A shareholder entitled to attend this Meeting and vote is entitled to appoint a proxy to attend and vote for the shareholder at the Meeting. A proxy need not be a shareholder. If the shareholder is entitled to cast two or more votes at the Meeting the shareholder may appoint two proxies and may specify the proportion or number of votes which each proxy is appointed to exercise. A form of proxy accompanies this Notice.

To record a valid vote, a shareholder will need to take the following steps:

  • 3.1 cast the shareholder's vote online by visiting www.investorvote.com.au and entering the shareholder's Control Number, SRN/HIN and postcode, which are shown on the first page of the enclosed proxy form; or
  • 3.2 complete and lodge the manual proxy form at the share registry of the Company, Computershare Investor Services Pty Limited:
    • (a) by post at the following address:

Computershare Investor Services Pty Limited GPO Box 242 MELBOURNE VIC 3001

OR

  • (b) by facsimile on 1800 783 447 (within Australia) or +61 3 9473 2555 (outside Australia); or
  • 3.3 for Intermediary Online subscribers only (custodians), cast the shareholder's vote online by visiting www.intermediaryonline.com,

so that it is received no later than 11.00 am (Adelaide time) on 21 July 2014.

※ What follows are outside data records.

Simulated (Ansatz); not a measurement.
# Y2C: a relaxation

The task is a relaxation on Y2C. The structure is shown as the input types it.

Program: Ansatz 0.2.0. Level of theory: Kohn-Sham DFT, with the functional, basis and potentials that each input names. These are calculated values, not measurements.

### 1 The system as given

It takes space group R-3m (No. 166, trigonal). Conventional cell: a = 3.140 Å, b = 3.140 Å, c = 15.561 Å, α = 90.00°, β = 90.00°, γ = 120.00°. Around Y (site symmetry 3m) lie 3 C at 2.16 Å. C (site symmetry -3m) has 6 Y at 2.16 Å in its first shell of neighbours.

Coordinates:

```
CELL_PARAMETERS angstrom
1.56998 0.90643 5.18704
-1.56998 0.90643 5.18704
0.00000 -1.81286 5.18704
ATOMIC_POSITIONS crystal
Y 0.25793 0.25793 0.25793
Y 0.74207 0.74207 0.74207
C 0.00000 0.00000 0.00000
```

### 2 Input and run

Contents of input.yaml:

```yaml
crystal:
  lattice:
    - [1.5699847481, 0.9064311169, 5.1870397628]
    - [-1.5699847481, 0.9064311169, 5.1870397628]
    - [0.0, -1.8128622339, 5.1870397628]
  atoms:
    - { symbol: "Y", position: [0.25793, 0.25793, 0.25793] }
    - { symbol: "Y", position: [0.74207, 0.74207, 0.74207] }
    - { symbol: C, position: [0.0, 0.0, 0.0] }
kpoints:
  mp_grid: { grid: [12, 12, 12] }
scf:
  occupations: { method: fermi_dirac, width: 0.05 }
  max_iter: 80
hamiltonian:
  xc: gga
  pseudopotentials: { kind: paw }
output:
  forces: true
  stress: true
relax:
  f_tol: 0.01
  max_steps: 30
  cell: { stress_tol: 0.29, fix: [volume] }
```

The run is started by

Please note that if the chair of the meeting is your proxy (or becomes your proxy by default), you expressly authorise the chair to exercise your proxy on each of Resolutions 1, 2 and 3 even though it is connected directly or indirectly with the remuneration of a member of the Key Management Personnel for the Company, which includes the chair. If you appoint the chair as your proxy you can direct the chair to vote for or against or abstain from voting on Resolutions 1, 2 and 3 by marking the appropriate box on the proxy form.

Undirected Proxy Voting by the Chair of the Meeting

The chair of the meeting will not vote any undirected proxies in relation to Resolution 2 unless the shareholder specifically authorises the chair to vote in accordance with the chair's stated voting intentions. If a shareholder wishes to nominate the chair as their proxy for the purpose of Resolution 2, the shareholder must either tick the 'for', 'against' or 'abstain' box directing the chair how to vote, or tick the box authorising the chair to vote in accordance with his or her stated voting intention, on the enclosed Proxy Form in order for their proxy vote to be counted. Alternatively, shareholders can nominate as their proxy for the purpose of Resolution 2 a proxy who is not a member of the Company's Key Management Personnel or Closely Related Party. That person would be permitted to vote undirected proxies.

The chair intends to vote undirected proxies in favour of each item of business.

4. 'Snap Shot' Time

The Company may specify a time, not more than 48 hours before the Meeting, at which a 'snapshot' of shareholders will be taken for the purposes of determining shareholder entitlements to vote at the Meeting. The Directors have determined that all shares of the Company that are quoted on ASX as at 7.00 pm (Adelaide time) on 21 July 2014 shall, for the purposes of determining voting entitlements at the Meeting, be taken to be held by the persons registered as holding the shares at that time.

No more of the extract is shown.